A “Cease Fire”

Here are some thoughts on the cease fire just…negotiated…between Israel and Hamas.  These thoughts come against the backdrop of two concerns.  For one, how is it possible to negotiate with terrorists?  Their behavior makes them fundamentally untrustworthy.  This is illustrated by Hamas’ own behavior in the past: every cease fire to which they’ve pretended to agree has been broken by their own terrorism, most often by a simple renewal of rocket attacks against Israeli civilians and their children.  For another, I listened to Israeli Prime Minister Benjamin Netanyahu’s speech announcing to his country the current cease fire.  His diction and tone of voice were that of a defeated man.  He knows Israel lost this latest overt war.

Now let’s read between the lines of Jennifer Griffin’s article for Fox News.

…Hamas spokesmen had leaked to the press that the cease-fire would begin at 9 pm local time on Tuesday, but that was before [Secretary of State Hillary] Clinton had landed in Jerusalem.  It would take another 24 hours for the deal to be finalized.

Not even Hamas’ MFWIC, Ismail Haniyah, would have been foolish enough to make such a claim in the absence of an agreement.  Doing so, far from pressuring Israel, would have been seen for the blatant desperation that an empty claim would have been.  There was a cease fire agreement in place; its announcement and implementation were delayed for 24 hours—and for one more Hamas act of terrorism, a bus bombing in Tel Aviv—so that our own Secretary of State could arrive in country [emphasis added]:

In the official statement released by the White House Wednesday

The President commended the Prime Minister [of Israel] for agreeing to the Egyptian cease-fire proposal—which the President recommended the Prime Minister do.

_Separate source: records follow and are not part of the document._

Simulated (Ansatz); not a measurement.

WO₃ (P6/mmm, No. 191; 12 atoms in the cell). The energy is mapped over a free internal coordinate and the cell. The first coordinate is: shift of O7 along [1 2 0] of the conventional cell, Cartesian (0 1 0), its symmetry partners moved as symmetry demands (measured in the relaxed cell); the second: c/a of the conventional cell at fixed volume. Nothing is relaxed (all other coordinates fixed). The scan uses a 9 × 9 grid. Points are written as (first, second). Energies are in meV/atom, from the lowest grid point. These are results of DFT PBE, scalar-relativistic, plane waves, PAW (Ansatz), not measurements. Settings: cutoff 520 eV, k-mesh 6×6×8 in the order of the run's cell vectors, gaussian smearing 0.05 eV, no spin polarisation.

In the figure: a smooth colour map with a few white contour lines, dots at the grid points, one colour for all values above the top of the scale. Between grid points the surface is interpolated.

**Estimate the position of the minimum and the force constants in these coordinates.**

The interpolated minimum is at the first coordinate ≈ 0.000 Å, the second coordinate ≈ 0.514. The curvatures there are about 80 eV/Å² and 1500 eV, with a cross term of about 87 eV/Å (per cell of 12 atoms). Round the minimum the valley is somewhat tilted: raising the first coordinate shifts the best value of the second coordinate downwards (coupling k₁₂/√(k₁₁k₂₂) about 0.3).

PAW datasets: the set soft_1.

Moreover, the Israelis were prevented from responding to the bus bombing, even to the extent of delaying for another day or two implementation of the cease fire.  Instead, the US pushed Israel into agreeing just hours after that atrocity.  This was a cessation of fighting for which Israel was not ready and which Israel was pressured to accept, hence Netanyahu’s air of defeat.

What came out of this foisted cease fire?

There was no talk of disarming Hamas or preventing the re-arming of Hamas….

And

The deal elevates Iranian proxy groups such as Islamic Jihad and Popular Resistance Committees who can serve as spoilers and decide to fire more rockets into Israel.

And

…this truce really elevates Hamas as a power player as opposed to an underground terror movement.

On a practical level, Hamas is left with some 8,000 rockets and associated launch facilities intact, its Command and Control facilities and personnel damaged but functional, and its cottage industry of in-Gaza rocket and launcher manufactury still functional.  The Israeli goal of crippling Hamas’ war fighting capacity was cut off midgame.

On the other hand,

“The goal must be a durable outcome that promotes regional stability and advances the security and legitimate aspirations of Israelis and Palestinians alike,” Clinton said in Cairo.  “We appreciate President Morsi’s personal leadership and Egypt’s efforts thus far.

Egypt’s president, a member of the Muslim Brotherhood, now will be held accountable if Hamas or anyone else fires rockets from Gaza into Israel.  On the line is $1.5 billion dollars in U.S. aid to Egypt.

But what is the value of such an accountability and of this particular example of moral equivalence?  Islamic governments have a long and venerable history of putting their own interests above those of their people: we’ll cut off Egypt’s aid?  Pssh.  On the other hand, this “accountability” of Egyptian President Mohamed Morsi Isa El-Ayyat can work to his favor.  With the Muslim Brotherhood universally and lethally anti-Israel (if there’s one thing these guys agree with Persian mullahs about, it’s that Israel must be destroyed), the rearming and refitting of Hamas through the Sinai and the Egyptian border with Gaza will simply make Morsi look good in the shower where it counts, the anti-Israel community.

On top of this, as Spiegel Online International reports, the Israelis were forced to elevate Morsi themselves in the eyes of anti-Israeli terrorists for helping the Israelis with Hamas:

Israeli Foreign Minister Avigdor Lieberman saw it necessary to thank Morsi for his role in bringing about a truce.

And the US now accepts Israel and terrorists on the same plane.

So again, what has come out of this cease fire?  Increased danger to Israel, with an increasingly uncertain ally standing near it.